Sunday, February 26, 2012

Proving Pair Programming: How and Why it Works

In the first two posts in the Demystifying Agile, I wrote about how to plan release with Scrum and how to use agile estimation techniques in a Scrum project. Delving deeper into the agile software development process, there is one practice that is by far the least popular with traditional managers, and even with many developers. It is the practice of pairing on development tasks. In this post I will attempt to clear the air a bit, explaining why it works and how to make it work for you.

First, a story…

Roughly five years ago I had to rewrite a project from scratch. The details that led to that point are of lesser import, but what is important is that it was a codebase that took three developers eight months to develop and it had four months worth of ugly patches that sorely needed to be refactored. And a few breaking changes in the requirements. And I had 30 days. And two developers (myself included).

Rather than splitting the work, we decided to pair. We paired for 6-7 hours out of eight working hours every day.
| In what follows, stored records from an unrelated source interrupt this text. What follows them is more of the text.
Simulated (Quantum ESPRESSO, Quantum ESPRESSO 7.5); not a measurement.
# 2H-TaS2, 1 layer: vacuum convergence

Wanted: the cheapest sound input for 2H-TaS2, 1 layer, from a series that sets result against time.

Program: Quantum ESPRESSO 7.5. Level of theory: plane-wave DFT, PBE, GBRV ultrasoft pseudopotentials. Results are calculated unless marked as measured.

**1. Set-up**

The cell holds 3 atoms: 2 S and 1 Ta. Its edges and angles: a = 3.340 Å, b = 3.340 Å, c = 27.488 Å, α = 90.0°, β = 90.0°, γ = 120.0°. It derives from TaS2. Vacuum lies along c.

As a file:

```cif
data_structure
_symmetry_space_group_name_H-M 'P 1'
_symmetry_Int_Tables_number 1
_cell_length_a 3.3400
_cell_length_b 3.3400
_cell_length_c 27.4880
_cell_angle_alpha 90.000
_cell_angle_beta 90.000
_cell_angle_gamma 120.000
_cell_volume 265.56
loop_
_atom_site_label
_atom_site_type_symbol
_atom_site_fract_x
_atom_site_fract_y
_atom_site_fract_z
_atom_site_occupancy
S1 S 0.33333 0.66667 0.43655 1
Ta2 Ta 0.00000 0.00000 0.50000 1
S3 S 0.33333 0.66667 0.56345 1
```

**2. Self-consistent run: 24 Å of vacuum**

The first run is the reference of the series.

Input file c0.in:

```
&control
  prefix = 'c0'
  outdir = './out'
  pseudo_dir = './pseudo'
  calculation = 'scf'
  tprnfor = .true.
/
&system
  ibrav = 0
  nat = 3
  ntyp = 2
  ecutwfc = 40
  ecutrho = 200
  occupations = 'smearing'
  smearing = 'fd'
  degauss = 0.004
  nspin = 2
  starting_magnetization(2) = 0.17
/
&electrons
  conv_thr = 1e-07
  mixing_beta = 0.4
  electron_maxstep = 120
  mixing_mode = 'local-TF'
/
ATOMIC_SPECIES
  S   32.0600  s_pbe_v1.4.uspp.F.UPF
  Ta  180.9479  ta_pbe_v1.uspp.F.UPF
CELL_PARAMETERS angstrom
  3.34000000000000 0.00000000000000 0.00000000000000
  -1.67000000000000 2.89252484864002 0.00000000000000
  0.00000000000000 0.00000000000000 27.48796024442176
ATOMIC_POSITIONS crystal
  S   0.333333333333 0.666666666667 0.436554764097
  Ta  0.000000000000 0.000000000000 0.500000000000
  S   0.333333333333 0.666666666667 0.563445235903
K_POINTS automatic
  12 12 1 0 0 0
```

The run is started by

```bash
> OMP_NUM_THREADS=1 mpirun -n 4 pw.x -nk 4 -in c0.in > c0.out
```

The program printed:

The result was more robust, extensible and better performing than before.

And we did it in 20 days.

Why did it work?

From a strictly mathematical standpoint, it shouldn’t have been done. I’ve rewritten projects before, and while it often doesn’t take as much time as it originally did, it doesn’t take a lot less time. We took the work of 24 man-months, and completed it in 40 man-days.

Here are what I believe to be the reasons we achieved the results:

  1. With two developers, equally participating on the project, we had immediate code-review done as we develop. It is a (should be) well known fact that the shorter the feedback cycle, the easier it is to act on the feedback. With near-instantaneous feedback, the improved quality is simply automatically baked in.
  2. Two developers have two different sets of experiences, bringing in a different point of view. Any iffy idea is immediately examined. You don’t get to to sip your own cool-aid when you pair.
  3. With another developer near you all day (or most of the day), you are more focused on your work. You don’t go off on a tangent, reading up on a new technique or gizmo, and you don’t get lost in the quagmire of email: You explicitly decide which distractions to acknowledge and which to postpone. And if you don’t, your pair will help you.
  4. It’s much more difficult to cut corners with someone else (your pair) looking over your shoulder; your guilt will stop you, or his will. Any corners cut (or conversely, taking too long to complete a task) will only be the result of an explicit decision by both of you. Explicitness tends to cut down on occurrences.
  5. Two-legged-distractions (a.k.a corporate-drive-by incidents, a.k.a. managers and coworkers) tend to bother you less when you’re sitting with someone else. They often go look for someone easier to single out if possible. There’s strength in numbers. If that fails, the fact that you’re already sitting with someone will give you a good valid excuse to ignore the distraction.

As you can see, these observations, my experiences, are not easily measurable. They are, however, no less real.

How to make it work for you

First, forgive me for the following copout: YMMV (Your Mileage May Vary); nothing I can write is guaranteed to work for everybody. But I do expect the following ideas to work for most developers who are willing to give it a shot:

  1. Give it a shot. Seriously, it won’t bite. And you can always quit (though winners don’t quit, and quitters don’t win).
  2. Don’t do it the whole day, and don’t work a long day. Pairing is very draining because it demands a focus far greater than you are likely to achieve on your own. Work for no more than 8-9 hours a day. Pair for no more than 6-7 of them. Leave an hour or so for email, meetings, easy no-brainer tasks, and other nuisances.
  3. Pair with someone that could review your work. Offer to pair with that developer on his task after that.
  4. Don’t hog the keyboard. Switch every now and then. Otherwise you have one developer and a bored observer who’s wasting his or her time.
  5. Don’t declare it – just do it. Pairing is a hard sell. Results aren’t. Besides, it is usually easier to get forgiveness than it is to get permission.

I hope this post helps you add a trick to your agile bag. It worked wonders for me.

Assaf.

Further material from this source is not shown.